Godfather: A New Beginning

(For the audio version of this blog, please visit: http://brothersinchristcmf.org/wp-content/uploads/2022/09/Mass-Blog-for-the-25th-Sunday-in-Ordinary-Time-2022.mp3)

Humanity’s worst vice has always been envy of God’s power. That desire not only never ends well, it never ends. That’s the moral of the cinema’s classic Godfather saga. Michael Corleone—heir to his father’s crime kingdom—starts out as a reluctant heir to his father’s power over enemies and is eventually drawn wholeheartedly into it. He gradually commits more and more unspeakable crimes against humanity while assuming his father’s role as head of “The Family.”

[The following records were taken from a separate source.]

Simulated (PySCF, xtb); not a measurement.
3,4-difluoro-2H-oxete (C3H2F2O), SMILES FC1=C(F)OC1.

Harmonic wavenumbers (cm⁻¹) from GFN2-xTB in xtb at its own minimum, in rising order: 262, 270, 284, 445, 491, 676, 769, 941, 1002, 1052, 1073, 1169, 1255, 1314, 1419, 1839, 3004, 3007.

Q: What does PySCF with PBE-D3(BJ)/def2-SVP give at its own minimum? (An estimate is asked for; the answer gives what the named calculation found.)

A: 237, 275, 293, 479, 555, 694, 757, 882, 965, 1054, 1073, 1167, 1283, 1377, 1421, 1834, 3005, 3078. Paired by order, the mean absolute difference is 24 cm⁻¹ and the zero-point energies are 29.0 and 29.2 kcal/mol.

At one point he thinks he might be able to escape this quagmire into which he was drawn, but then, when he thinks he’s out, as he famously says … “They pull me back in!”

The final installment, Godfather III, ends as an old and tired Michael Corleone gazes outward onto the world that created him, then looks back into his own soul, sorrowful for his misspent life. He’s cursed by the kingdom he chose. It leaves no room for atonement, and a concluding coda explains the regret that underlies this family curse:

“When the Sicilians wish you ‘Cent’anni’ … it means ‘for long life.’ … and a Sicilian never forgets.”

Or forgives, according to Director Francis Ford Coppola. He once explained Michael’s fate to an interviewer: “For his sins, he has a death worse than death.”

That is the kind of hell we contemplate through this Sunday’s readings. First, the prophet Amos speaks to us as if we were old Michael Corleone, contemplating our crimes (Am 8:4-7):

Hear this, you who trample upon the needy and destroy the poor of the land! … The LORD has sworn by the pride of Jacob:  Never will I forget a thing they have done!

Thank God for Paul, who in our second reading from his letter to Timothy (1 Tm 2:1-8), guides the new Church’s leaders away from coveting God’s judgment seat and toward a life imitating their Master’s desire to forgive.

First of all, I ask that supplications, prayers, petitions, and thanksgivings be offered for everyone, for kings and for all in authority, that we may lead a quiet and tranquil life in all devotion and dignity. … It is my wish, then, that in every place the men should pray, lifting up holy hands, without anger or argument.

Finally, through the parable of the steward whose dishonesty curses him to a long life among others like him who know nothing of the tranquility or dignity Paul encourages, Jesus describes the moral of this man’s Godfather-like saga (Lk 16:1-13):

“If you are not trustworthy with what belongs to another, who will give you what is yours? No servant can serve two masters. He will either hate one and love the other, or be devoted to one and despise the other. You cannot serve both God and mammon.”

The good news is, God offers us forgiveness and release from our own hell of endless regret and opens the door to the peace of mind that comes with a new and eternal beginning. The first step outside ourselves is ours.